More Details Of Russian-Armenian Gas Deal Released

MORE DETAILS OF RUSSIAN-ARMENIAN GAS DEAL RELEASED
By Anna Saghabalian

Radio Liberty, Czech Rep.
Oct 31 2006

New details emerged on Tuesday of the latest Russian-Armenia energy
deal that will give Russia’s state-run Gazprom monopoly a commanding
share in Armenia’s natural gas distribution network and, most probably,
the incoming gas pipeline from Iran.

Karen Karapetian, director general of the ArmRosGazprom (ARG) network
operator, said Gazprom will pay $118.8 million to raise its share in
ARG from the current 45 percent to 58 percent.

The takeover was officially announced by the Russian energy giant
on Friday and confirmed by President Robert Kocharian on Monday. It
appears to be part of a broader Russian-Armenian agreement reached last
April. That deal allowed Armenia to temporarily avoid a doubling of
the price of imported Russian gas in exchange for ceding more energy
assets to Moscow. Those include the incomplete Fifth Unit of the big
thermal power plant in Hrazdan.

Karapetian revealed that Fifth Unit formally belongs ARG, another 45
percent of which has until now been owned by the Armenian government.
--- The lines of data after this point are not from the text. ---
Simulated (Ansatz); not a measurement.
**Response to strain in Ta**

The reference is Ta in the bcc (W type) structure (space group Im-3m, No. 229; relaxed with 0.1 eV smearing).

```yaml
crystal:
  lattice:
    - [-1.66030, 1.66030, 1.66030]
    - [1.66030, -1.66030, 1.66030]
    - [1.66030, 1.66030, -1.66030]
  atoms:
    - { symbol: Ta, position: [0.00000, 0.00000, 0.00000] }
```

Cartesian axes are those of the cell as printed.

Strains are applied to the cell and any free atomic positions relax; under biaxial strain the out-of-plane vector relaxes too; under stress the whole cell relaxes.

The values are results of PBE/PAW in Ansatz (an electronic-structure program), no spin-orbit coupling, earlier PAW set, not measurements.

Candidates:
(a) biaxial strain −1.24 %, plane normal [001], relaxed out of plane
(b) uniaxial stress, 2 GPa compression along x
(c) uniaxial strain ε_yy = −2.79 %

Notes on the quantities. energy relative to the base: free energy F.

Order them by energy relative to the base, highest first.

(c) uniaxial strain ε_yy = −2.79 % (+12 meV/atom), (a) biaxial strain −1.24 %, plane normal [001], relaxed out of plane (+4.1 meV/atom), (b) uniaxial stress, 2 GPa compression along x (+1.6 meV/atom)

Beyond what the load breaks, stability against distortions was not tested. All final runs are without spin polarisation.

That stake will be diluted to approximately 30 percent as a result
of the latest deal.

"This is the sum needed for buying the Fifth Unit," Karapetian said
of the $118.8 million to be paid by Gazprom. "Who is buying it?

ArmRosGazprom. By what means? By means of the issuance of additional
shares [in ARG]. Who is buying the new shares? Gazprom."

"Why not the government of Armenia? Ask the government," he added.

The government announced in April that the Russians will pay $248.8
million for the modern facility and spend an additional $180 million on
completing it in the next few years. The lump sum may well be including
the cost of the first Armenian section of the under-construction
pipeline from Iran which is widely expected to be incorporated into
the ARG network.

Armenian officials for months denied reports that Russian control of
the Iran-Armenia pipeline is another, unpublicized provision of the
April deal. Still, Prime Minister indicated last week that this is the
case, arguing that "it would be illogical to have two gas distribution
networks in Armenia." A leading Moscow daily, "Kommersant," described
on Tuesday the anticipated Russian takeover of the pipeline as the
Kremlin’s "main, if not the sole, geopolitical victory in the region
registered in the last several years."

Karapetian claimed, however, that the government in Yerevan has
not yet decided who will own the pipeline. "Gazprom is right to be
willing to buy the pipeline," he said. "But I don’t know whether or
not Armenia will agree to sell it."

The overall deal will reinforce Russia’s already pervasive presence
in the Armenian energy sector which government critics in Yerevan
say is turning into an economic stranglehold. But Karapetian strongly
defended it, downplaying the fact that the bulk of the Armenian gas
infrastructure is now owned by Gazprom and another Russian energy
firm, ITERA.

"We remain an Armenian company not only because we pay taxes and are
registered in Armenia but because you will find few companies that
have invested $83 million here in the last four years," he told a
news conference.

Armenia’s severe energy crisis of the early 1990s disrupted
centralized gas supplies to virtually all individual consumers. ARG,
which currently employs some 6,000 people, began slowly but steadily
restoring them shortly after its establishment as a Russian-Armenian
joint venture in 1997. The process gained momentum in 2002 and seems
to be nearing completion.

According to the ARG chief executive, 84 percent of the country’s
households now have access to gas, saving at least $160 million in
combined expenditures on winter heating each year.